August 12, 2022
Updates in ID, KY, MI, and VA
As we reported last month, Virginia convened a task force to make recommendations for the manufacture and sale of hemp extracts, pursuant to recently-passed HB 30. This week, the Roundtable’s General Counsel, Jonathan Miller, testified at the task force’s second meeting. His remarks (beginning at 1:27:14) and the entire meeting can be viewed online. In both his testimony and written comments, Jonathan praised policymakers’ mission to regulate intoxicating compounds as adult-use cannabis, but raised objections to the treatment of hemp products—with any amount of THC—with burdensome restrictions, such as age limits. Here’s some local coverage of the hearing.
Michigan’s Cannabis Regulatory Agency recently proposed a rule setting 1 mg per serving and 10 mg per container THC limits for edible, inhalable, and other hemp-infused products. The rule does not apply to topical products, but it would treat as marijuana most full and broad spectrum hemp products. We shared our concerns with the regulators and had a productive meeting about the proposed rule. The regulators were receptive and asked for our written comments, which we submitted and hope will be considered in the development of a final rule.
A Kentucky court issued a permanent injunction prohibiting the Kentucky State Police from taking any criminal action against hemp products with 0.3% delta-9 THC or less, including delta-8 THC products. The permanent injunction follows a temporary injunction issued in the same case earlier this year. The case relates to the Kentucky Department of Agriculture’s April 2021 letter stating that delta-8 THC is illegal and warning that actions involving delta-8 THC could result in administrative and criminal penalties. The court’s decision will likely inspire another legislative effort next year to regulate delta-8 THC in Kentucky, perhaps something similar to SB 170—a bill that passed the state Senate in 2022 but failed to pass the House.

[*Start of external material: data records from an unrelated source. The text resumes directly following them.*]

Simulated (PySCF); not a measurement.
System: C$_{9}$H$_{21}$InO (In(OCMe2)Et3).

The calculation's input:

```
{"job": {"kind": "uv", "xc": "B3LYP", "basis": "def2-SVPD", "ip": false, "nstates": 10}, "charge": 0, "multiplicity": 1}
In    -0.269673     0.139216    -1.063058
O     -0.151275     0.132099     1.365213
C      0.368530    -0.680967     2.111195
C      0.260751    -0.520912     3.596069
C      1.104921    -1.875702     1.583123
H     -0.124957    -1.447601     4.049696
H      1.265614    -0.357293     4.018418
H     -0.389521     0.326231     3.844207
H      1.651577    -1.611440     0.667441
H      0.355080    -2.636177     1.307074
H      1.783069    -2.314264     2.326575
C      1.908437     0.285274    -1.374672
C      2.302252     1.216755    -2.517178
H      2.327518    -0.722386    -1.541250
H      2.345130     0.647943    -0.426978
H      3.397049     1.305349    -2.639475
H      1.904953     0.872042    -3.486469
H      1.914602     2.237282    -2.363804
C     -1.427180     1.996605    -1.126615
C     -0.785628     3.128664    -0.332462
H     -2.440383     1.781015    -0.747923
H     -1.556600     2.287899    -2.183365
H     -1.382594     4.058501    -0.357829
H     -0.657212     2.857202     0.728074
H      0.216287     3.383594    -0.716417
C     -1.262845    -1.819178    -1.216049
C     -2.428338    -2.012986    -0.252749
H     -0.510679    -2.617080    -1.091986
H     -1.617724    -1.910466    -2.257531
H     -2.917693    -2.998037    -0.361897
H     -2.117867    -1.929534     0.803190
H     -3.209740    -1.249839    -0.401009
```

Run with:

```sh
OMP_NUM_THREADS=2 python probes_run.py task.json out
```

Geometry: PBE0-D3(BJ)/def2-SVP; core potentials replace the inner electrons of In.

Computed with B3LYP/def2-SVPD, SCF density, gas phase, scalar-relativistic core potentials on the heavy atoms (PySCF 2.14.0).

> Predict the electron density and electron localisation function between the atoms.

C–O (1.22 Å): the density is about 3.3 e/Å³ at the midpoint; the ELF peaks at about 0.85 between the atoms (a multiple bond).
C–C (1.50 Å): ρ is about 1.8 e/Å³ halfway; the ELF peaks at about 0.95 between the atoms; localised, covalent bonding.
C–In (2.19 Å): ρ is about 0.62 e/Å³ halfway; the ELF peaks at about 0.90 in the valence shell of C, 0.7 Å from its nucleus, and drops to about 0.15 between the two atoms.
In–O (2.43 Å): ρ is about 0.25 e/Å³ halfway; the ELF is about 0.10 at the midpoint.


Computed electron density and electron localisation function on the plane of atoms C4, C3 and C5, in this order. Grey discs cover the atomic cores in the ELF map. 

Lastly, on July 20, the Idaho Department of Agriculture announced its intention to, beginning November 1, take enforcement action against hemp and hemp-derived animal feeds and remedies, products which the Department considers illegal. The National Animal Supplement Council (NASC) quickly reached out to the Department to raise concerns and request a meeting. According to NASC, it is unclear whether the Department’s policy will apply to dosage form animal health products, which are not typically regulated as animal food or feed products. Additionally, NASC pointed out that robust data shows that properly manufactured hemp food and feed products do not pose high risk to animals for negative health consequences. We thank NASC for its leadership on this important issue and will monitor its discussions with the Department.